As we handed him our passports, I was a little nervous. I spent the last two years in Iraq and Pakistan and was used to not necessarily being totally welcome as an American.
However, upon seeing the American passports, the young Libyan opposition member manning the border smiled and asked if we were journalists. When we responded that we were humanitarian workers, he filled out our paperwork on our behalf, gave us a Libya stamp in our passports and waved us through.
As the landscape turned from sandy and rocky to green fields and trees, I watched and wondered what awaited us in Benghazi, knowing Libya would be unlike any emergency response I had done before. We passed several checkpoints, each one staffed with opposition members smiling and waving us through upon hearing we were Americans. From the border at Salloum, Egypt most of the way to Benghazi, we were teased with glimpses of a very blue Mediterranean Sea, which made the trip feel more like a vacation than an emergency response to a conflict zone. Everything in the east was calm and sleepy towns welcomed us as we drove past men tending their flocks of sheep and goats in the countryside.
Life, for the most part, seems to be progressing fairly normally in Benghazi — yet there is evidence of the war. Several times we’ve driven past buildings that have been burned out and some that are bullet-ridden. But there are traffic police in the streets (apparently they are mostly volunteer), people are driving around, shops are open for business and restaurants are serving food.
The cool, blue waters of the Mediterranean Sea shine outside my hotel window, belying the situation continuing in western Libya. From the hotel balcony, I could see the ship on which two of my colleagues would travel to Misrata in order to assist with providing humanitarian aid to some of the third-country nationals stranded there. They also assisted the International Organization for Migration (IOM) in bringing around 1,000 of third-country nationals back to Benghazi where they will await transportation home. These Mercy Corps colleagues are currently in Misrata conducting assessments of the situation on the ground.

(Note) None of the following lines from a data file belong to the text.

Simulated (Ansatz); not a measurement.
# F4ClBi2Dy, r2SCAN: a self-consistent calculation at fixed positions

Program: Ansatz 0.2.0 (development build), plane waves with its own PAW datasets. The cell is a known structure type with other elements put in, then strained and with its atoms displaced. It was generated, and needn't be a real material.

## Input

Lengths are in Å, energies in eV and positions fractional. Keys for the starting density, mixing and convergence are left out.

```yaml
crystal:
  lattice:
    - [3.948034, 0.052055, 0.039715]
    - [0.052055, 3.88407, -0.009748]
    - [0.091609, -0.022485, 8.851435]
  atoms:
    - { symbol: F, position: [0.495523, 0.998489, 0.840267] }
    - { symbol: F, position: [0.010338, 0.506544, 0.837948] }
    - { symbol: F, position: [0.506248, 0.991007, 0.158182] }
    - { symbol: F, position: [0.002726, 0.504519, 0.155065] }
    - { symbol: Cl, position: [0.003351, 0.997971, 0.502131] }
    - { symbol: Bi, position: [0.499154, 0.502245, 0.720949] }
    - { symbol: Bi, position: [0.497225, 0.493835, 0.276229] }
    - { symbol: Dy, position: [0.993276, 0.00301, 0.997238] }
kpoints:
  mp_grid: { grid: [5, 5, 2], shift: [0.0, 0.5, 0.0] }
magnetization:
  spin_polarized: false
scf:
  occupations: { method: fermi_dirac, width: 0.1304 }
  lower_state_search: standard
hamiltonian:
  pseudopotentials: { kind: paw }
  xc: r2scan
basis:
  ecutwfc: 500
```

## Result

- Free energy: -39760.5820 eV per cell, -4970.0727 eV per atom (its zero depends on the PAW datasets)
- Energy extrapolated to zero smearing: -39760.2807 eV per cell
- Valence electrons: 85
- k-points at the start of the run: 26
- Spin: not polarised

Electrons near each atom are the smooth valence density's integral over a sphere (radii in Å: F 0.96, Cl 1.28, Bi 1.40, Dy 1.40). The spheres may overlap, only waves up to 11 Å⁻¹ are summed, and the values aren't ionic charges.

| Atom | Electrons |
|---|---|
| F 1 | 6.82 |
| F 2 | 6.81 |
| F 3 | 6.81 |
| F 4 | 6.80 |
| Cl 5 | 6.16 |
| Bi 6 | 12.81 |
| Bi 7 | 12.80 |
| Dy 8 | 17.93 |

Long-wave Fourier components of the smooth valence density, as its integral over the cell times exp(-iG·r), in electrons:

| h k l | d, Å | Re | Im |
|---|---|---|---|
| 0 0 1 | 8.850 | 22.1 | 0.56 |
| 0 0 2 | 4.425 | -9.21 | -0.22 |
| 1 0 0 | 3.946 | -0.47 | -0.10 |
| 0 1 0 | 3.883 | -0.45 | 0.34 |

My first two days in Libya were mostly spent in meetings with United Nations agencies and Libyan charities. As I walked into a meeting with one Libyan organization, my spirits lifted immediately from the uncontained excitement in the room generated by dozens of youth busy at work.
In one room was a group of girls creating handicrafts in the Libyan opposition colors of red, black and green. They proudly displayed their prayer beads, ribbons and bracelets and gave us several as gifts. The organization sells the handicrafts to raise money for their activities, such as food and clothing distributions to tens of thousands of families in eastern Libya.
Together with the Libyan boy scouts and local religious leaders, this organization was able to put together a database of 55,000 families in need of assistance. In yet another room, a young woman described to us how the youth at their organization have come together to start their own newspaper/newsletter. Several youth were out on the streets talking to Libyans about their thoughts, feelings and opinions about the conflict for the third edition coming out this week. In a third room, I became a little choked up as I watched a group of youth, ranging from 11 to maybe 25 years of age, making documentaries and putting together slide shows of the conflict and its effect on their lives.
The excitement in the office was tangible and not isolated. This same feeling can be felt buzzing through the lobby of the hotel and in speaking with Libyans in restaurants and on the street. I am really looking forward to meeting and working with other equally impressive local organizations in the weeks to come here in Libya.